My glorious Lord, I thank You for being the Lord of all Truth. Help me to daily turn my eyes and ears to that Truth so that I will be able to see the evil leaven all around me. Give me wisdom and the gift of discernment, dear Lord, so that I will be able to immerse myself into the mysteries of Your holy life. Jesus, I trust in You.
 
Tuesday 6th Sunday in Ordinary Time 2024
Opening Prayer: Lord God, you permit me to be tempted. It is an opportunity to resist the way of the devil and embrace the way that leads to eternal life. Help me to persevere on the good path. Strengthen my heart for the battle against evil.
 Encountering the Word of God
 1. Jesus’ Warning: The Gospel reveals that the disciples of Jesus struggled to understand the recent words and actions of Jesus. While crossing the sea of Galilee in a boat, Jesus puts his disciples on guard against the leaven – the hypocrisy and evil intentions – of the Pharisees and Herod. But the disciples think that Jesus is commenting on them forgetting to bring bread for the boat ride. Jesus asks them to look at their hearts to see if they have hardened them. Do they fail to realize who Jesus truly is and what Jesus is doing?

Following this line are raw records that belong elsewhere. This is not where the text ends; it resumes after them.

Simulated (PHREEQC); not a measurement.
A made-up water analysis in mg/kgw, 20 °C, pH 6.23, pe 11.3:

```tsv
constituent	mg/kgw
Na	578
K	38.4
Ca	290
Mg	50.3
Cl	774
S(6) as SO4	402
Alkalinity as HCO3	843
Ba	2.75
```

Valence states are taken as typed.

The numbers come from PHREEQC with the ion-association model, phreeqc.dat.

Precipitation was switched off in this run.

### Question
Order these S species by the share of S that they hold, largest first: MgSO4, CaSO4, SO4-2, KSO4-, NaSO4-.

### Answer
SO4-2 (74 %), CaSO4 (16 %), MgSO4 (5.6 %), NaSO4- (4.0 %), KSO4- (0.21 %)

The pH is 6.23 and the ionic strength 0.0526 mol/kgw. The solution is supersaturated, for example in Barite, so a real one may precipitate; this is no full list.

 2. Understanding the Bread Miracles: Jesus leads his disciples in a reflection about the two miracles in which he multiplied loaves for the crowds. He invites his disciples to reflect on the numbers involved in both miracles and understand how they refer to Israel and to the Gentiles. The five loaves, the five thousand, and the twelve baskets refer to the five books of Moses (the Torah) and the twelve tribes of Israel. The seven loaves, the four thousand, and the seven baskets refer to the whole world (the four directions) and either the seven days of creation or the seven nations representing the Gentiles in the land of Canaan. Jesus wants his disciples to understand that the wall of separation between Israel and the Gentiles is being torn down. The Old Covenant is passing and is being brought to fulfillment in the New. Both Israel and the Gentiles are called to table fellowship in the one Kingdom of God inaugurated by Jesus and present mysteriously in the Church.
 3. Perseverance During Temptation: In the First Reading, James teaches that God is not the cause of temptation. Temptation normally arises from our desires and passions. We can either persevere and not give in to temptation or we can succumb to temptation. The latter leads to sin in our lives. Instead of maturing in the Christian life and persevering on the path to holiness and perfection, the one who allows sin to grow in them is destined to spiritual death and risks eternal separation from God.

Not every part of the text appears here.